The History of Gold

Posted by Nalin Singapuri on

What is Gold?

Briefly here, gold is ambiguous term. It can refer to AU / the 79th atomic element gold, or it can refer to an alloy made from this element which also contain other metals. 

24k gold is the element gold. Any lower karat number is a gold alloy where the element gold is mixed with other metals.

Most gold jewelry is made from gold alloy - 10k, 14k, 18k are all common.

 

How Is Gold Made?

If you thought JRR Tolken's ring death story was intense - consider the origin story of the element gold. It's forged not just in the heart of stars - but in the heart of supernovas, just before they explode under their gigantic mass.

Supernovas are formed by enormous stars when the process of nuclear fusion goes amok. Stars shine through fusion - the combination of two light elements into a heavier element.

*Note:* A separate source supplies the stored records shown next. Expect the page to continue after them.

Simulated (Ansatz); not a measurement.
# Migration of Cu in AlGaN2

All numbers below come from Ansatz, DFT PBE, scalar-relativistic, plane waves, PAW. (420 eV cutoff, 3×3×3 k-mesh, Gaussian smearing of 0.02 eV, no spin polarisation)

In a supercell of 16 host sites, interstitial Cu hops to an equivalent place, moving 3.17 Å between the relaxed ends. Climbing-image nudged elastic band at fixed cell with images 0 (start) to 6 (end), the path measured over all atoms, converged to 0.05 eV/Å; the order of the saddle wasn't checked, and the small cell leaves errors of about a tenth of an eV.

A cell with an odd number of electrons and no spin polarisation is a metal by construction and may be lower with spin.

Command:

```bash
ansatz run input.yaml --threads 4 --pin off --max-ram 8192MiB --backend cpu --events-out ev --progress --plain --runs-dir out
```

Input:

A star starts as ball of hydrogen. Hydrogen fuses into helium until there is no hydrogen left. For sufficiently large stars this helium will fuse into carbon, then oxygen, neon, magnesium, silicon and finally iron. Here - again for sufficiently large stars - the star blows off most of its outer layers. However in the runaway fusion just prior to this explosion it creates gold (and other assorted heavy elements dependent upon the stars size) which is dispersed to nearby solar systems in a gigantic blast. 

Theres a second known source of gold - sometimes the remnants of two supernovae (neutron stars) collide, and such collisions create even more gold. In August 2017 signatures of heavy elements including an estimated 3-10 earth size masses of gold were observed in the GW170817 neutron star merger.

 

Where Does Earths Gold Come From?

The center of the earth is estimated to contain enough gold to cover the entire surface a few feet high. The earth was born with this supply some four billion year ago. Most of this heavy metal migrated to the core when the earth was a liquid ball of rock - 99% of earths gold remains in the core to this day.

Lucky for us other rocks in our solar system were also seeded with gold, and some of these hit the earth after it solidified a bit giving us a bit more gold on the surface of the planet. For example a meteor impact about 3 billion years ago seeded the Witwatersrand mines - where some 40% of the gold we mine today originates.

  

How Long Will Gold Last?

Gold is overrepresented in museum collections for a reason.

From a human perspective: gold (element or alloy) lasts forever. Is almost non-reactive - it does not rush or decay or tarnish when exposed to oxygen (golds patina develops over decades and centuries). In its purest form gold is soft and prone to being dented or misshapen. In alloy form its stronger. 14k gold offers a good balance between durability and easy upkeep - 58% gold content imparts gold color and non-reactive properties while nickel, copper, silver, and zinc serve to strengthen to the metal.

All the gold on earth was created in supernovas, before the creation of our solar system, it became dispersed in the astroids and rocks from which the earth formed. The gold on earth will outlast all the stars you see in the sky (although there is some chance it will become incorporated into a red-dwarf sun some five billion years from now).

 

Why is Gold Precious?

Gold has been used for currencies and decor almost universally. Divergent cultures repeatedly decided that gold is precious. Why?

1) Gold was technologically simple. Of the seven metals known in antiquity, gold is the only one that occurred regularly in native form in the natural environment. One can mine for gold in river pebbles and find it in exposed nuggets.

2) Gold was hard enough to be useful but soft enough to be malleable.

3) Gold does not tarnish or degrade.